I have a 1985 Williams Sorcerer with a problem I've never seen addressed before. The bottom of the backbox has a very nasty crack in it that goes the entire width of the machine. This crack is causing the backbox to lean forward precariously; right now I have a piece of metal with two wood screws (one above, one below the crack) that's quite possibly the only thing keeping the backbox from cracking the rest of the way and crashing down onto the playfield box. The crack is as much as 2-3mm wide looking at it from the back of the machine.

Anyone have any advice about how to go about repairing this? My tentative plan of action is to use Q-tips to get wood glue inside the crack, then take off the back legs so the backbox is leaning backwards to close the crack, and leaving it that way until it sets and dries. Does that sound like a reasonable plan?

#2 6 years ago

I would remove the backbox and use clamps.
Moisten the crack with water and use a toothpick to work some Gorilla Glue into the crack then clamp it.

#3 6 years ago

Tracelifter is right on with his recommendation but I would take the backbox to a local cabinet shop. They can dado cut the bottom of the backbox and reinforce with strips or planks of a good hard wood - do it right the first time.

#4 6 years ago
Quoted from tracelifter:

I would remove the backbox and use clamps.

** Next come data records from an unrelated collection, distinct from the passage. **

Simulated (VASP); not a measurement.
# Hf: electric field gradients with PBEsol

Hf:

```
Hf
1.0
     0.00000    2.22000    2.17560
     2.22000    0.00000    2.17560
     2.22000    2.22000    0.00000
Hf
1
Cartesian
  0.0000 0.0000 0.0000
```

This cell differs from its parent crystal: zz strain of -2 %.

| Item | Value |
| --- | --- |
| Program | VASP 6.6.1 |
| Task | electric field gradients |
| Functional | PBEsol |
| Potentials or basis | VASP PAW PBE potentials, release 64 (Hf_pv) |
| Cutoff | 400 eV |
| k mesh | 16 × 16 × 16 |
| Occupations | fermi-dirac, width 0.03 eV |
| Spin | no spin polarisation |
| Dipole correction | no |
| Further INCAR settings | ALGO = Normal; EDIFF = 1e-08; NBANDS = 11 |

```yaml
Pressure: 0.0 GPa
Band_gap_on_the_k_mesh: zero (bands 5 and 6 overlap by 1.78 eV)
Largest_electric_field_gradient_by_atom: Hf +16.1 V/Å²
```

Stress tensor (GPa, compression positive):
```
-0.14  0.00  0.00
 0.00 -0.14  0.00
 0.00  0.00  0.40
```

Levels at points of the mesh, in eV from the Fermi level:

I did a similar repair and used construction adhesive which for me worked well because it can fill in small spaces if the joint isn't a perfect fit. It's also sandable & paintable.

#5 6 years ago

Here's how I've done it in the past.

Get a hardwood 2x4. Cut one piece that will barely fit between the inner backbox walls
Cut a 2nd piece that will span the underside of the backbox

Flip the backbox upside down. Inject titebond wood glue into the splintered/cracked spots generously. Use a chip brush, syringe, q-tips, whatever you have. Using the 2x4 pieces, clamp the bottom panel of the backbox and pull it 'square' Some wax paper on the 2x4s may make it easier to get the 2x4s out, as the glue will attach them to the backbox otherwise.

Let it dry for a few days, unclamp, touch up paint.

This method has held up OK for me long-term; if you could disassemble the backbox, perhaps you could cut a replacement lower panel and just swap that panel.

#6 6 years ago

I thought about using clamps, but I'm not sure that the clamps that I have are deep enough to be able to reach all the way to the back of the backbox from the front, since the only other place I could put the clamps are inside the hole that the cables go through into the body of the machine, and that wouldn't apply pressure on the outside parts of the crack at all.

I'll have to do some measuring and see whether the clamps will reach or not. The only other option I can think of is turning the backbox upside-down and stacking weight on top of it. I'm certainly not enough of a carpenter to try replacing the bottom panel entirely.

#7 6 years ago


Here on the bottom of the page you can see, how I made it...


#8 6 years ago

I took another look at my Sorcerer, and remembered the other reason I was trying to think of a solution other than using clamps-- Sorcerer is a System 9 and the speaker panel is bolted in there tight, unlike my System 11s where the speaker panel lifts right out. I'd probably be able to unscrew the speaker panel, but it'll add a good bit more work to the job.

#9 6 years ago

I can tell you the wrong way, which is what some previous owner did to my Gulfstream.
Do not use perforated metal pipe strapping strips around the outside of the backbox screwed into the wood with rusty screws and washers.
That's a crime that should not be repeated.

3 weeks later
#10 6 years ago

It turns out the crack in the backbox isn't where I thought it was. The bottom of the backbox has separated from the back of the backbox, so clamps aren't going to help, and I found out I didn't need to remove the speaker panel (a real pain to remove) until I already had done so.

I'm thinking after I attack this with wood glue and some kind of nails, of getting a backbox latch like the System 11 games have and installing it, because that would fasten the back of the backbox to the main body of the machine and take the stress off the back/bottom crack area.

3 months later
#11 6 years ago

What I ended up doing: I used wood glue and a handful of wood screws to fix the crack. I had to be careful because I couldn't put wood screws into the bottom of the backbox where the backbox rests on the neck of the body, for obvious reasons, so the screws ended up in the left, center, and right parts. It was a 2-person job, one to hold the backbox down to close the crack and the other to drill the pilot holes for the wood screws. I haven't reassembled it yet but I also bought two of the System 11-style backbox latches that I intend to install after reassembly.